[CONJ-484] Aurora failover => ArrayIndexOutOfBoundsException / AccessDenied - Jira

Details

Type: Bug
Status: Closed (View Workflow)
Priority: Critical
Resolution: Incomplete
Affects Version/s: 1.5.9
Fix Version/s: N/A
Component/s: aurora
Labels:
None
Environment:
Aurora

Description

Hi all,

I'm running Aurora failover testing with the help of MariaDB connector recently and discovered this weird issue.

Preparation:

Aurora cluster with 2 instances: test-01 and test-02, cluster end point is test-cluster.
jdbcUrl="jdbc:mysql:aurora://test-cluster.rds.amazonaws.com:3306/Test?log=true"
Using MariaDB connector version 1.5.9 due to concern on usePipeAuth.
Java server application have all kinds of queries hitting db server.

Test1:

test-01 is the writer and test-02 is the reader.
launch server application.
Result: fine.
(Clean up by terminating server application)

Test2:

Click failover in AWS console for test cluster.
Wait until it completes: test-02 is the writer and test-01 is the reader
launch server application
Result: getting exception.
(Clean up by terminating server application)

Exception:

Caused by: java.lang.ArrayIndexOutOfBoundsException: -10

    at org.mariadb.jdbc.internal.util.buffer.Buffer.readShort(Buffer.java:98) ~[server.jar:?]

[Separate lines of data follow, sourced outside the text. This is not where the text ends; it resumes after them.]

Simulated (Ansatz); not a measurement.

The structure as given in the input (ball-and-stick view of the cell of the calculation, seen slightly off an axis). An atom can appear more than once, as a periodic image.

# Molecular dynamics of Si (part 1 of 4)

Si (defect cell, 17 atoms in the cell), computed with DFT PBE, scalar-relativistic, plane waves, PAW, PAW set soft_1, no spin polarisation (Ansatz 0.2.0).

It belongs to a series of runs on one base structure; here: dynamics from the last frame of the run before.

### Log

    at org.mariadb.jdbc.internal.packet.dao.ColumnInformation.<init>(ColumnInformation.java:148) ~[server.jar:?]

    at org.mariadb.jdbc.internal.protocol.AbstractQueryProtocol.readResultSet(AbstractQueryProtocol.java:1195) ~[server.jar:?]

    at org.mariadb.jdbc.internal.protocol.AbstractQueryProtocol.readPacket(AbstractQueryProtocol.java:1089) ~[server.jar:?]

    at org.mariadb.jdbc.internal.protocol.AbstractQueryProtocol.getResult(AbstractQueryProtocol.java:1031) ~[server.jar:?]

    at org.mariadb.jdbc.internal.protocol.AbstractQueryProtocol.executeQuery(AbstractQueryProtocol.java:203) ~[server.jar:?]

    at sun.reflect.GeneratedMethodAccessor25.invoke(Unknown Source) ~[?:?]

    at sun.reflect.DelegatingMethodAccessorImpl.invoke(DelegatingMethodAccessorImpl.java:43) ~[?:1.8.0_121]

    at java.lang.reflect.Method.invoke(Method.java:498) ~[?:1.8.0_121]

    at org.mariadb.jdbc.internal.failover.AbstractMastersListener.invoke(AbstractMastersListener.java:355) ~[server.jar:?]

    at org.mariadb.jdbc.internal.failover.FailoverProxy.executeInvocation(FailoverProxy.java:200) ~[server.jar:?]

    at org.mariadb.jdbc.internal.failover.FailoverProxy.invoke(FailoverProxy.java:192) ~[server.jar:?]

    at com.sun.proxy.$Proxy42.executeQuery(Unknown Source) ~[?:?]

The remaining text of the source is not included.